Closed fryeguy52 closed 4 years ago
@trilinos/muelu,
These are showing errors like shown here showing:
...
STS::magnitude(diagVec->norm1() - diagVec->getGlobalLength()) < 100*TMT::eps() = false == true = true : FAILED ==> /gpfs1/jenkins/serrano-slave/workspace/Trilinos-atdm-serrano-intel-opt-openmp/SRC_AND_BUILD/Trilinos/packages/muelu/test/unit_tests_kokkos/TentativePFactory_kokkos.cpp:362
...
[FAILED] (0.00249 sec) TentativePFactory_kokkos_double_int_int_Kokkos_Compat_KokkosOpenMPWrapperNode_MakeTentativeVectorBasedUsingDefaultNullSpace_UnitTest
Location: /gpfs1/jenkins/serrano-slave/workspace/Trilinos-atdm-serrano-intel-opt-openmp/SRC_AND_BUILD/Trilinos/packages/muelu/test/unit_tests_kokkos/TentativePFactory_kokkos.cpp:264
Can someone please update this unit testing code to use TEST_FLOATING_EQUALITY() so we can see the actual numbers to see how far this is failing by? For example, you could use:
TEST_FLOATING_EQUALITY(
STS::magnitude(diagVec->norm1()),
STS::magnitude(diagVec->getGlobalLength()),
STS::magnitude(100*TMT::eps()),
That would print the numbers being compared and the tolerance so we can see why this is failing.

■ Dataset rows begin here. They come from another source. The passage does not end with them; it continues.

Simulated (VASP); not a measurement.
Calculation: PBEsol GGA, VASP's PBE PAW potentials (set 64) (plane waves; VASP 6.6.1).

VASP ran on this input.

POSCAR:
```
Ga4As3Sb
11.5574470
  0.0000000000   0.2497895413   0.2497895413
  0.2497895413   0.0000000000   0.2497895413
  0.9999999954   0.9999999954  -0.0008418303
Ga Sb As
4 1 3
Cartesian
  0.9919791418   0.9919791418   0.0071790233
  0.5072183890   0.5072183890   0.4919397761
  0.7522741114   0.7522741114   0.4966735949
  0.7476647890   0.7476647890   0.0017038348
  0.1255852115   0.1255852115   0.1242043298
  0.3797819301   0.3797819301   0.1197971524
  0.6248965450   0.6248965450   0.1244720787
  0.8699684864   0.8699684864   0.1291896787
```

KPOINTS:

@bartlettroscoe sure I can work on this, I have modified a few things in MueLu recently to start using the epsilon function from Teuchos instead of hard coding a value and it could be the reason for this failure.
@bartlettroscoe @fryeguy52 I have a PR in progress that updates a few tests in MueLu that were failing for various reasons. Among them the offending unit-test pointed to above.
I also want to point at that the pull request auto-tester does not seem to turn on the Teuchos_GLOBALLY_REDUCE_UNITTEST_RESULTS
which seems odd and potentially dangerous!
@lucbv said:
I also want to point at that the pull request auto-tester does not seem to turn on the
Teuchos_GLOBALLY_REDUCE_UNITTEST_RESULTS
which seems odd and potentially dangerous!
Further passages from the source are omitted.